Trek Star Productions has bonds trading in the secondary market that mature in 14.00 years. Each bond pays an annual coupon of $102.75 with a face value of $1,000.00. Investors in Trek Star debt currently seek an 12.00% return.

To find the price that investors are willing to pay for the bonds issued by Trek Star Productions, we can use the formula for the present value of a bond, which consists of two components: the present value of the annual coupon payments and the present value of the face value at maturity.

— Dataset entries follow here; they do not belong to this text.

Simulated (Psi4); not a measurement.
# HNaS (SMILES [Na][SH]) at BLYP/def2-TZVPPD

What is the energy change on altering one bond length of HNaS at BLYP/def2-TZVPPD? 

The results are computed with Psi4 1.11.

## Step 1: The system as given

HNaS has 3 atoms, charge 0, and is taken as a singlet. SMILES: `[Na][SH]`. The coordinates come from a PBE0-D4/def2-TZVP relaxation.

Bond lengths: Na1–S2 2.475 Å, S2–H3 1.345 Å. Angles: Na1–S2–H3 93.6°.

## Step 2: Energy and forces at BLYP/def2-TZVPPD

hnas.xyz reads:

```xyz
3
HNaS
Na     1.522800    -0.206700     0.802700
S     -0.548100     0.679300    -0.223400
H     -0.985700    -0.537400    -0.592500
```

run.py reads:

The formula for the price of the bond (P) is given by:

\[ P = \sum_{t=1}^{n} \frac{C}{(1 + r)^t} + \frac{F}{(1 + r)^n} \]

where:

• \( C \) = annual coupon payment ($102.75)
• \( F \) = face value of the bond ($1,000.00)
• \( r \) = market interest rate (12.00% or 0.12)
• \( n \) = number of years to maturity (14.00 years)

Now, let's calculate it step by step.

Step 1: Calculate the present value of the coupon payments

The present value of the annual coupon payments \( C \) can be calculated using the present value of an annuity formula:

\[ PV_{\text{coupons}} = C \times \left(1 - (1 + r)^{-n}\right) / r \]

Substituting the values:

\[ PV_{\text{coupons}} = 102.75 \times \left(1 - (1 + 0.12)^{-14}\right) / 0.12 \]

Calculating \( (1 + 0.12)^{-14} \):

\[ (1.12)^{-14} \approx 0.2261 \]

Now, substitute this back into the formula:

\[ PV_{\text{coupons}} = 102.75 \times \left(1 - 0.2261\right)/0.12 \] \[ PV_{\text{coupons}} = 102.75 \times \left(0.7739\right)/0.12 \] \[ PV_{\text{coupons}} = 102.75 \times 6.4492 \approx 661.84 \]

Step 2: Calculate the present value of the face value

The present value of the face value \( F \) is calculated as follows:

\[ PV_{\text{face value}} = \frac{F}{(1 + r)^n} \] \[ PV_{\text{face value}} = \frac{1000}{(1 + 0.12)^{14}} \]

Calculating \( (1.12)^{14} \):

\[ (1.12)^{14} \approx 4.0588 \]

Now substitute back into the formula:

\[ PV_{\text{face value}} = \frac{1000}{4.0588} \approx 246.86 \]

Step 3: Add the present values to get the price of the bond

Now, we can sum the present values of the coupon payments and the face value:

\[ P = PV_{\text{coupons}} + PV_{\text{face value}} \] \[ P \approx 661.84 + 246.86 \approx 908.70 \]

Thus, the price that investors are willing to pay for the bonds from Trek Star Productions is approximately $908.70.

what values do i enter for N, i/y, PV, PMT, and FV to solve n a finance calculator?

To enter the values for a bond pricing calculation on a financial calculator, you need to identify what each of the variables represents and align them with the bond's characteristics. Here's how to configure the inputs for a standard financial calculator:

1. N (Number of Periods): This is the number of years until the bond matures. In your case, this is 14 years.

2. I/Y (Interest Rate per Year): This is the annual yield or return that investors are seeking. In your case, this is 12% (enter as 12).

3. PV (Present Value): This is the current price of the bond. Since you're trying to find the price, you will calculate it, but you can leave this blank or enter it later if you're using the calculator iteratively.

4. PMT (Payment): This represents the annual coupon payment. In your case, this is $102.75.

5. FV (Future Value): This is the face value of the bond that will be received at maturity. In your case, this is $1,000.

Now, to summarize:

• N = 14
• I/Y = 12
• PV = ? (you'll calculate this)
• PMT = 102.75
• FV = 1000

Using these inputs, you would typically solve for the PV (present value) using the bond pricing functionality on your finance calculator. The calculator should return the price of the bond, which you expect to be around $908.70, as calculated earlier.